UCL / TLOmodel

Epidemiology modelling framework for the Thanzi la Onse project
https://www.tlomodel.org/
MIT License
13 stars 5 forks source link

Make `BitsetHandler` variable width and a pandas extension #1448

Closed willGraham01 closed 1 month ago

willGraham01 commented 3 months ago

Concerns #1316 |

Introduces the functionality for us to store bitsets as an extension to pandas, rather than having to use the BitSetHandler as an intermediary class.

bitset series (and thus dataframe columns) are stored as fixed-width bytestrings, where each character is represented by a np.uint8. The size of the bytestring (number of "characters") is chosen when the bitset is created to use the minimum number of bytes for each entry (IE we use 1 byte per 8 possible entries in a bitset).

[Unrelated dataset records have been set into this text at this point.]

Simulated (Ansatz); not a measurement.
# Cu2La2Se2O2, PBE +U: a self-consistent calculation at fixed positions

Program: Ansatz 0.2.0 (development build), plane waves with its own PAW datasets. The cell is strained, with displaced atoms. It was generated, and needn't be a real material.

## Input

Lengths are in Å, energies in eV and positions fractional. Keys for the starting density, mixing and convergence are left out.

The BitsetArray provides the necessary ExtensionArray instance for pandas series and dataframes. The operators like <=, ==, <, etc have been overloaded to perform their entry-wise set equivalents, so users should be able to interact with the series in the following manner:

bdt = BitsetDtype(0, 1, 2, 3, 4, 5, 6, 7, 8)
a_series = pd.Series([{"1"}, {"4", "8"}, {"2", "7", "3"}], dtype=big_bdt)

# Return a boolean series indicating equality
big_s == {"4", "8"}
# Return a boolean series indicating entry-wise superset-ness
# Note this is equivalent to the 'in' functionality requested in
# https://github.com/UCL/TLOmodel/issues/1316#issuecomment-2052071639,
# but the 'in' operator has a particular meaning for series so we can't use it for this context.
big_s >= {"3"}
# Add an item to an entry
big_s.loc[0] += {"0"}

There are some more usage examples in the bitset_extension.py file, which is currently my quick-and-easy live testing ground.

TODO:

Tests

The basic pandas suite for testing DtypeExtensions passes, however we need some more tests for the functionality we are including on top. Primarily tests for how we handle different inputs when assigning and comparing (since allowing sets to be input values upsets pandas, since they are also iterables and so can be interpreted in a wonky way).

willGraham01 commented 3 months ago

@matt-graham I won't tag you for review just yet since there's still those bugs mentioned in the PR, but any comments you have (particularly if this was something you were expecting in here) would be appreciated :grin:

willGraham01 commented 2 months ago

Yeah I think everything is ready - will drop a comment on https://github.com/UCL/TLOmodel/issues/1316 saying we can now go ahead with the plan in the issue & remove the BitsetHandler class in favour of direct column manipulation.

(Bumping for review again sorry since new commit = new review required. Also we're hitting an error in the checks on a file that is not touched in this PR)

matt-graham commented 1 month ago

With regards to the failing Pylint check - I did a bit of reading at it seems there are some on-going issues with handling definitions in .pyi files in NumPy specifically within Pylint (https://github.com/pylint-dev/astroid/pull/2375), so I would say as the error does appear to be a false positive here, the simplest solution would be to just add a comment to locally disable checking for E0611 in the relevant line, that is something like

-from numpy.dtypes import BytesDType
+from numpy.dtypes import BytesDType  # pylint: disable=E0611
willGraham01 commented 1 month ago

pylint update fixes everything - adding a reminder note here for me to press merge once CI passes.